The third project was paid for by Yuriko Miyazaki and Andrew Robinson, and by another individual in memory of Joan M Dwyer. This was for my new hero, 72-year-old Kameyama-san, the only person on Oshika who was building his own house. He has worked so hard, all by himself, to the ridicule of so many others, and has built a lovely home for his family without knowing a thing about carpentry. He is such an inspiration and I think people like him deserve a break.

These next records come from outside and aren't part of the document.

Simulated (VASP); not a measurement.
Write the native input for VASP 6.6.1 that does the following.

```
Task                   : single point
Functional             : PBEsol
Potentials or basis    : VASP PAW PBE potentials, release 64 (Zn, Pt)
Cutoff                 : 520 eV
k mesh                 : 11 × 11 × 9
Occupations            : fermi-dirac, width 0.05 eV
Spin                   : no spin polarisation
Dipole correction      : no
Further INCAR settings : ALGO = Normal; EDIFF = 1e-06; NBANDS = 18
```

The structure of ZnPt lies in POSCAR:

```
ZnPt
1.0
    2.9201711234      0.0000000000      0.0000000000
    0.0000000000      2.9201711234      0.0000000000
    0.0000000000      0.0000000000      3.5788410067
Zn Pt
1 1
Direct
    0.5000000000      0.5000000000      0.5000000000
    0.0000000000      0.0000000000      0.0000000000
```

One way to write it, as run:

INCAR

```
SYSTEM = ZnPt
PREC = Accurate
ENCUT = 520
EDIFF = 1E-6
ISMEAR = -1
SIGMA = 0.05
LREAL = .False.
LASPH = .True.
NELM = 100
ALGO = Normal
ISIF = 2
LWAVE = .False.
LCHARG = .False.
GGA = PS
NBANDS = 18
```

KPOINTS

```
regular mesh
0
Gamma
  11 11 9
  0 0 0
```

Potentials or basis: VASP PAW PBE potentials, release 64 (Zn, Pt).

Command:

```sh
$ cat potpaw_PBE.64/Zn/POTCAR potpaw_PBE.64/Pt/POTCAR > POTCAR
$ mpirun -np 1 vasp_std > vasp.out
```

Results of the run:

The first time I visited him he was a bit withdrawn and reluctant to tell me what he needed but eventually told me a few practical things. I subsequently visited him a few times, each time bringing him something different — some clothes I thought he would like, a stove heater I knew he needed, my toolbox from Tokyo, some chocolates on Valentine’s Day. Now he doesn’t stop chatting to me, although I swear he’s not speaking Japanese because I don’t understand anything he says, but he laughs non-stop and that makes me laugh so somehow we manage to have fun together.
He drove me to a recycle shop in Ishinomaki so we could kit out his kitchen — we got the biggest fridge I have ever seen (and it was worth it just to see his smile), a gas range, a microwave, a sink and cupboard unit, a kotatsu, and a small home shrine. It came to ¥85,000 and I had budgeted ¥100,000 so I gave him the remaining ¥15,000 to pay for an electrician/plumber to help him set it all up.
The recycle shop staff loaded up the back of Kameyama-san’s truck, and held everything down by ropes. They redid everything when I told them we would be driving on Oshika, which has lots of windy roads and hills, but I wasn’t convinced that the massive fridge would still be upright by the time we got there (if it made the journey back at all). Kameyama-san’s driving didn’t help things — he actually went right through a red light with traffic coming from every direction and me shouting “aka aka aka,” which made him laugh even more so we ended up just laughing together the whole way back.
Watching Kameyama-san and his friend unload everything, put it in a wheelbarrow, push it down a hill, over a tiny bridge, and down another hill (this time covered in mud) to the house was a sight I will never forget. We all agreed that the fridge wouldn’t make it so I came back the next day with strongmen Seiji and Hiroyuki, except it had snowed in the night so now the fridge had to make that journey but in the snow — watching these four men carrying the fridge all the way to the house was hilarious. I love the way that Kameyama-san finds fun and laughter in everything he does, and it was such an honour to be a part of it.